A powerhouse of raw emotions that’s handled with remarkable care, shot with soaring compassion & told with astounding composure, Moonlight is a riveting character study that covers the themes of identity, masculinity & sexuality in an incredibly authentic manner, happens to have an in-depth understanding of its subject matter, and presents it with absolute honesty & patience to ultimately deliver a timeless tale that resonates on a deeply personal level.
Moonlight chronicles a young black man’s struggle to find himself and is told in three stages, each capturing a defining event in his life. In the first segment, he’s introduced as a shy & withdrawn kid who’s found by a drug dealer in his house and eventually opens up to him. The next part covers his stint with love & heartbreak in high-school, after which the story jumps a decade and shows him in a new avatar but carrying the same fragility beneath the tough exterior.
Written & directed by Barry Jenkins, Moonlight takes ample space & time to shape up its character and allows him to breathe & develop at his own pace. Expertly utilising elements like rough neighbourhood, negligent parent & never-ending bullying to add more flesh to the arc, Jenkins is able to provide his scripted persona a soul of his own and brings his inner conflict to surface with fine understanding of human behaviour & what it’s like to live in a state of constant fear.
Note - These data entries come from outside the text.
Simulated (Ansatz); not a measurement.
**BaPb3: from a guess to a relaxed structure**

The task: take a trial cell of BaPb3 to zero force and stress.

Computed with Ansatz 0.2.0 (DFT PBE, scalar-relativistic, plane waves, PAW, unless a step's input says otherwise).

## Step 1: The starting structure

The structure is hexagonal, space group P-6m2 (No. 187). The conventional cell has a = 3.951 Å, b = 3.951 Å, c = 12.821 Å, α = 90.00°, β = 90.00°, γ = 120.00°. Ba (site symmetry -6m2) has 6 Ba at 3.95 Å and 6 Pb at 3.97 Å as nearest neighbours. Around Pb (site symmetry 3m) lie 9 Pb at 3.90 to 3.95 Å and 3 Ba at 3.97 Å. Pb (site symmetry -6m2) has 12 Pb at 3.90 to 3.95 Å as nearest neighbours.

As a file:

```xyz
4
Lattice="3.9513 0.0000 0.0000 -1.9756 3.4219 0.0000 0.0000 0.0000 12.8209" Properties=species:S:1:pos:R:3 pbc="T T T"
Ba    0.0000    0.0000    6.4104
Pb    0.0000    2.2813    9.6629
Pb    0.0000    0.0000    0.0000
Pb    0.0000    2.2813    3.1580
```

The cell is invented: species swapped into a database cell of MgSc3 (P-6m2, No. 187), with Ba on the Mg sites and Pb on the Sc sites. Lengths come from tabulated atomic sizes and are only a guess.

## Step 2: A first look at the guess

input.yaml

The screenplay nicely deconstructs its central figure as Jenkins goes for visual, poetic storytelling and succeeds in expressing more with lesser words. The three-act structure does help in keeping the narrative more focused but the space between each segment nonetheless leaves a void of its own. Also, the different people who weave in-n-out of our protagonist’s life don’t get much screen time yet they have certain attributes that defines them while the main character is more or less like an empty shell.
The technical aspects are finely executed, and are very much in tune with what you’d expect from an indie feature. Jenkins experiments with different camera angles & colour grading techniques to provide a distinct look n feel and some of those results do lift up its imagery by an extent. Editing allows the plot to unfold at an unhurried pace but there are instances when a few sequences end up overstaying their welcome. And the background score is always in sync with its unraveling plot and silently uplifts the whole experience.
Coming to the performances, Moonlight packs a highly committed cast in Trevante Rhodes, Ashton Sanders, Alex Hibbert, André Holland, Naomie Harris, Mahershala Ali & others, and this very aspect is the film’s highlight. Rhodes, Sanders & Hibbert play the leading character to near-perfection and capture his inner turmoil & ache with astonishing flair to stand out in their respective segments. Ali isn’t around for long but still leaves a lasting mark, while Harris chips in with an excellent showcase in the role of the protagonist’s crack-addict mother.
On an overall scale, Moonlight is undeniably an emotionally absorbing & powerfully moving cinema that’s all the more strengthened by muscular performances from its cast and skilful execution from its filmmaker. Each one of the three actors playing the leading part leave a lasting impression, with Hibbert & Sanders expressing Chiron’s suppressed emotions with accuracy while Rhodes taking it a step further by perfectly demonstrating a longing soul beneath his sturdy persona. While I’m not as enamoured by it as everyone else seems to be, Barry Jenkins’ sophomore effort still makes up for a sensory experience that will reverberate most with those who can relate to it. Definitely worth your time & money.